RFC: Optimizing stripDup()

2001-11-02 Thread diskot123

(Note that this implementation has chosen to force every key to have a
>value.   That's because it relies on empty to indicate that a key hasn't
>been defined yet.  If there was an atomic test for 'is-a-key' (is
there?)
>if someKey is among the lines of the keys of myArray
Actually it would probably be a lot faster to force every key to have a
dummy value. This is because if you have 10,000,000 keys and do a lookup,
lookup time should be extremely fast and constant on any key(0
milliseconds) because it's using a hash(ie. associative array) and MC can
either find it or it can't. On the other hand 'is among' would force MC
to try to match each and every line of the keys..until it finds it, and
if there are 10,000,000 keys it could take a while.

I agree though that it would be useful for MetaCard to return something
other than empty..if a key can't be found..to differentiate between the
empty and non existing case.

Tuviah
http://members.aol.com/tuvsnyder/



Archives: http://www.mail-archive.com/metacard@lists.runrev.com/
Info: http://www.xworlds.com/metacard/mailinglist.htm
Please send bug reports to <[EMAIL PROTECTED]>, not this list.
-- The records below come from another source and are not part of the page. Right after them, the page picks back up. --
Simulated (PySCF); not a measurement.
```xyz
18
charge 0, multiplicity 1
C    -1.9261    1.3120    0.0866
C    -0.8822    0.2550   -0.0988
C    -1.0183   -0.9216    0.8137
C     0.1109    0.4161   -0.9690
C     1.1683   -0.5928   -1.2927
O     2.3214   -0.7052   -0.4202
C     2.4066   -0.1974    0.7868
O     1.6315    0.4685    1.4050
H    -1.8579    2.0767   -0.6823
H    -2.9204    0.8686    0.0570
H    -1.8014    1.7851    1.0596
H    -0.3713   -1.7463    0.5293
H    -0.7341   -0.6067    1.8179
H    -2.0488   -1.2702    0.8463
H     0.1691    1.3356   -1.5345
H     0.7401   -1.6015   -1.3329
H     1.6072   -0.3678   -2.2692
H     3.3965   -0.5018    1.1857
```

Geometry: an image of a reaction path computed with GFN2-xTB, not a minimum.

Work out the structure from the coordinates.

Re: RFC: Optimizing stripDup()

2001-11-01 Thread Jeanne A. E. DeVoto

At 2:56 AM -0800 11/1/2001, Ben Rubinstein wrote:
>(Note that this implementation has chosen to force every key to have a
>value.   That's because it relies on empty to indicate that a key hasn't
>been defined yet.  If there was an atomic test for 'is-a-key' (is there?)

How about
 if someKey is among the lines of the keys of myArray
?

--
Jeanne A. E. DeVoto ~ [EMAIL PROTECTED]
http://www.runrev.com/
Runtime Revolution Limited - Power to the Developer!



Archives: http://www.mail-archive.com/metacard@lists.runrev.com/
Info: http://www.xworlds.com/metacard/mailinglist.htm
Please send bug reports to <[EMAIL PROTECTED]>, not this list.




Re: RFC: Optimizing stripDup()

2001-11-01 Thread Ben Rubinstein

on 1/11/01 6:11 AM, LiangTyan Fui at [EMAIL PROTECTED] wrote:

> 
> The browser constructs the the following string and pass onto the server:
> http://localhost/cgi-bin/echo.mt?option=1&option=2&option=3
> 
> Suppose you are using a split command to parse the query string in the
> echo.mt script:
> 
> put $QUERY_STRING into x
> split x by "&" and "="
> put keys(x) into xKeys
> 
> you'll get only "option" in xKeys, and x["option"] gives you "3".
> 
> Hmm. should I bug report this?

It's not a bug - split is behaving correctly according to the spec - it's
just that this spec makes it tantalisingly close to a handy parser for URL
strings, but not quite right.  But the thing to do is use this as a cue to
define the spec you do want for that purpose, and implement it - eg:

function splitQueryString qs --> array
  set the itemdelimiter to "&"
  repeat for each item p in qs
put space into char offset("=", p) of p -- or use split in 2.4
put urlDecode(word 1 of p) into k
put urlDecode(word 2 to -1 of p) into v
--
-- may or may not want this, depending on what you're doing
if v = empty then put true into v
--
get formdata[k]
if it <> empty then put it & "," before v
put v into formdata[k]
  end repeat
  return queryparms
end splitQueryString

This will handle the multi-option case, and is also neater because it's
specialised for handling query strings - so it can do the URLdecoding.  If
you had a parallel function that parsed data 'POST'ed instead of sent in the
query string, then you could isolate the encoding issue - call one or other
function, and then either way have an array of parameters and values.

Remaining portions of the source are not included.